Question 5
The meaning of the word "candidate" is from the same root word as "Candide" and "candid"; it means "white", "unadulterated", "unsullied". The original Greek candidates wore white. Should these guys wear quilts?
Remember how we have always been told how fierce and brave Afghan soldiers have always been? How come our Afghans aren't?
If the government becomes a benevolent power in our lives, it will be the first time ever. Ask Iraq. Ask New Orleans. Ask the pensioner with the ever-changing social security goalposts. Even the church has a spotty record. And the government is a notoriously inefficient and dishonest middleman. Where does this enthusiasm for government action come from?
Acton asked, was there a partition--permanent, fundamental, decisive--between friends of freedom and others?
The "risk" concept is essential to free markets. Every economic encounter should contain risk because risk is a proxy for responsibility. If you can buy a house with no money down and get 125% from the bank, you can walk away from the mortgage with 25% of the loan and put it in your pocket. No risk. No responsibility. What about no risk, no value?
There were assessments that were made on the implications of withdrawing American troops from Afghanistan. Would they be called "models?"

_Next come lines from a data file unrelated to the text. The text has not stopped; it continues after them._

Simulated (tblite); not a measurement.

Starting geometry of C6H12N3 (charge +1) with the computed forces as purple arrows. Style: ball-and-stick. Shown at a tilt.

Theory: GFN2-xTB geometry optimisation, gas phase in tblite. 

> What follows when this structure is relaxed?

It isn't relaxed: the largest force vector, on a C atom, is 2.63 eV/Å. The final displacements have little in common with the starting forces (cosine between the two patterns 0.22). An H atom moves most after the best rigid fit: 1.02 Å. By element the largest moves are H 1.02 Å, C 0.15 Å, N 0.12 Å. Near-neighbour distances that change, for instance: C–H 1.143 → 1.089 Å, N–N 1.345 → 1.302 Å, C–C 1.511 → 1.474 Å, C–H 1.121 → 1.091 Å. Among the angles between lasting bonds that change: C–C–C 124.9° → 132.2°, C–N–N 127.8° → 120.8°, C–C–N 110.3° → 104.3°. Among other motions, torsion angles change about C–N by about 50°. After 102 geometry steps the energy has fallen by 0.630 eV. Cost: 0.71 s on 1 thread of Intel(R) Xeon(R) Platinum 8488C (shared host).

“Like those of imperial Rome, America’s elites are an urban and international group, perhaps on their way to forming a distinct transnational class. They are cosmopolitan citizens who often have more in common with members of that same class around the world than with other members of their own society. The elites of Washington, New York, Los Angeles, and Boston may be American by birth, but their wall hangings are from Peru, their sculptures from Nunavut, their literary fiction from Sri Lanka, their CDs from Brazil, their basmati from India, their wine from New Zealand. Their religious values, if they have any, may be drawn impressionistically from Eastern and Western traditions—an eclectic pantheon.” [Excerpted from Are We Rome? The Fall of An Empire And The State of America by Cullen Murphy, 2007, p. 147.]
Do these two quotes describe the tension in American politics today?
Will landlords who are not allowed to collect rent keep their property up?
Is our biggest problem financial? Military? Education? You could make an argument that our biggest problem is the disintegration of the family, particularly the abnegation of parental leadership and responsibility. The one social structure commented on in the New Testament over and over again is divorce and this country, a professed Christian nation, has a divorce rate of over 50%. I once asked a basketball coach who coached a private grade school team and an inner-city team what the difference between the two jobs was. He said in the private school he put the kids on the floor and watched them for quickness, vision, enthusiasm, and coachability. With the inner-city team, he started each practice by asking who had eaten that day and first took the rest to lunch.
This is clearly a serious problem. The New Orleans disaster shows there are simply a lot of people out there who need help managing their lives. Should they be having children in this difficult life of theirs as well?
Too tough? Yet we are able to ask very hard questions of the elderly now; those end-of-life equations are serious, regardless of how they are diminished. Why not pair-bonding and reproduction questions? Clearly, a lot of people need help and we have a sacred private sector model: Harmony.com. Imagine how we could increase the information available with the government's huge reach. Why not a National Mating Service?
Biden seems to argue that he was bound in Afganistan by Trump's agreement with the Taliban. How come he didn't feel bound by Trump's decision on Iran, the Keystone Pipeline, and the Paris Accords?
We will probably spend a lot of O2 debating over how the dreaded Afghans could give up the fight in a week. How about some debate over the geniuses who thought this invasion and transfer of power was a good idea in the first place?
As an aside, do governments ever learn, or do we just do Vietnams every generation or so?
If you were a struggling nation, would you want our help?
The Open Science Collaboration announced that it had tried to replicate one hundred published psychology experiments sampled from three of the most prestigious journals in the field. Of the studies that had originally reported positive results, an astonishing 65 percent failed to show statistical significance on replication, and many of the remainders showed greatly reduced effect sizes.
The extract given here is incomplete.